In 2011 Mayor Bloomberg assured us that the NYPD was not crudely designating all Muslims as potential terrorists. “We don’t stop to think about the religion. We stop to think about the threats and focus our efforts there," he said. NYPD Commissioner Ray Kelly has made similar comments. All are untrue. A new book by two Pulitzer Prize-winning AP reporters shows that the NYPD treated mosques as potential criminal organizations, spying on them with no other specific justification other than the faith itself.
According to the two reporters, Matt Apuzzo and Adam Goldman, the FBI hasn't opened up a single investigation on a mosque as a terrorist enterprise. Meanwhile, the NYPD was spying on at least a dozen as early as 2003, recording sermons, taking down names, descriptions, and phone numbers.
As Apuzzo and Goldman explain in their book, the FBI technically has the power to surveil mosques, but chooses not to. "We don't target mosques," a supervisory FBI agent is quoted as saying. "Mosques don't conspire. Mosques don't blow things up."
But even if the FBI wanted to indiscriminately spy on mosques, the department is answerable to Congress and their own Inspector General, both of whom are sensitive to First Amendment breaches. Not so, for the NYPD.
In 2003 the NYPD's Intelligence Division's chief David Cohen, a former CIA executive, asked a federal judge to relax the guidelines for NYPD surveillance. Cohen explained that the NYPD would conduct "Terrorism Enterprise Investigations [TEI]" when "facts or circumstances reasonably indicate" that groups of people were plotting an act of terror or a violent crime.
The judge agreed, giving the NYPD plenty of leeway. Judge Charles Haight wrote that TEIs "may be less precise than that directed against more conventional types of unlawful conduct…It often requires the fitting together of bits and pieces of information, many meaningless by themselves, to determine whether a pattern of unlawful activity exists."
So the NYPD immediately set out to spy on mosques, their attendees, and their leaders, even when the leaders were cooperating with police. The Justice Department has declined to investigate the NYPD's activities. President Obama's Homeland Security advisor says everything is fine.

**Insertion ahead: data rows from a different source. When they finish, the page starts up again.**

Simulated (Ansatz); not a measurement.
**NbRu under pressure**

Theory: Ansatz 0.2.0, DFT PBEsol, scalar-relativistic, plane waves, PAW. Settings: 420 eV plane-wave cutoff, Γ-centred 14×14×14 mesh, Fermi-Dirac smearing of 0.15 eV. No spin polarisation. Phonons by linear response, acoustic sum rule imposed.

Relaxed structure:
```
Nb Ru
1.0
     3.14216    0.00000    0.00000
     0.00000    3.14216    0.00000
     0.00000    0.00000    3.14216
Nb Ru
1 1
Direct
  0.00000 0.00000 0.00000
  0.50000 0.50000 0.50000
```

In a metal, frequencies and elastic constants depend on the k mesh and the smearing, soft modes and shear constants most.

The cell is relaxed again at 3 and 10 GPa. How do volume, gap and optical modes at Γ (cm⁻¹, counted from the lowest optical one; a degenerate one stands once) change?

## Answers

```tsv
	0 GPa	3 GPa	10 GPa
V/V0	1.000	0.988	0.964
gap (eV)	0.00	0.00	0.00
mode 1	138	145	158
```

The NYPD's surveillance hasn't generated a single lead as it alienated Muslim communities across New York City. In fact, as Apuzzo and Goldman argue in their book, the NYPD Intel unit actually hindered terrorism investigations, and almost ruined the probe into the bin-Laden backed 2009 plot to detonate bombs on the subway.
In April, Commissioner Kelly said that "nothing" has changed with the way the NYPD conducts its surveillance.